Dictionary definitions reflect modern and changing language usage by the public. It's like a democratically elected office for words: members of the general public choose words based on misinformation, stubbornness, and the way their parents, friends and teachers choose their words. Dictionary editors are like the electoral college: they look at what the general public has chosen to use for words and definitions, then choose for themselves which of those make it into the dictionary. Not everyone will agree on the new word or definition, but in a few generations it will be history and no one will care. When was the last time you heard anyone bitch about Grover Cleavland being elected?
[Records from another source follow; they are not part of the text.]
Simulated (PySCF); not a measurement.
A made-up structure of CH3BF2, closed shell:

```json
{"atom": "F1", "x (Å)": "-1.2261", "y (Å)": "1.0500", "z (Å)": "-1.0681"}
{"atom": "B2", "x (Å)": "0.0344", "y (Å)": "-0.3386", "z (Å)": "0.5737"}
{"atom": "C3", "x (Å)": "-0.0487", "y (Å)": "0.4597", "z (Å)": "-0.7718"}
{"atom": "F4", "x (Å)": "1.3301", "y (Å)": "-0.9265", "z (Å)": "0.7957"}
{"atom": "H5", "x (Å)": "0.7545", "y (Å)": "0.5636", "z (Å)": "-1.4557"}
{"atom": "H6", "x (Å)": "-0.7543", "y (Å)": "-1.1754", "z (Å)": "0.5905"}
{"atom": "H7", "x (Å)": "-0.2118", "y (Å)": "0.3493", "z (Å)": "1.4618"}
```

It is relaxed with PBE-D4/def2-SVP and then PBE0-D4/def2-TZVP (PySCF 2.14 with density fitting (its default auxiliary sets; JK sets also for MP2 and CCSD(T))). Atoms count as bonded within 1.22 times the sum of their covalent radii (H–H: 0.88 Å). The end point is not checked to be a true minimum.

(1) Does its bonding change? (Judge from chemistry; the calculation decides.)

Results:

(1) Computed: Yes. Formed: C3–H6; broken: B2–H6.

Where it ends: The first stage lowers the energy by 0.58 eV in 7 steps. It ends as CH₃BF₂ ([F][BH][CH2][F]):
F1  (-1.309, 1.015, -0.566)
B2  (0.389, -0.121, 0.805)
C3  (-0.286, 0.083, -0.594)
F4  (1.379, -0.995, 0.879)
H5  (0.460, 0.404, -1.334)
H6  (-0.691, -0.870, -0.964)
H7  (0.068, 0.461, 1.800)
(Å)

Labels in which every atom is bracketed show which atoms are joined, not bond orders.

I don't like Java, but I do have a couple of issues here:
Java doesn't have pointers" my pasty white behind, every object is a pointer in java,
Every object is a reference in Java. There is a world of difference between a name which refers to some object and an integer which might refer to some object, but you can still do integer math, and the object might not even be there anymore...
This is almost as if you're trying not to see the advantages. No more segfaults. No double-frees, no crazy-ass debugging where the wrong method gets called because your pointer is pointing to the wrong (or a corrupt) vtable, and you really have to try to get a memory leak.
they do manage to use pointers to prevent first class object copying, so then they added clone() etc.
And the number of times I should've just passed the original object, vs the number of times I really didn't want it to implicitly clone something? Again, I have to give this one to Java, with the caveat that the interface to clone() kind of sucks. Ruby has dup, and all objects have it by default. Implementing clone() in Java is a pain, and if an object doesn't implement it, you're SOL.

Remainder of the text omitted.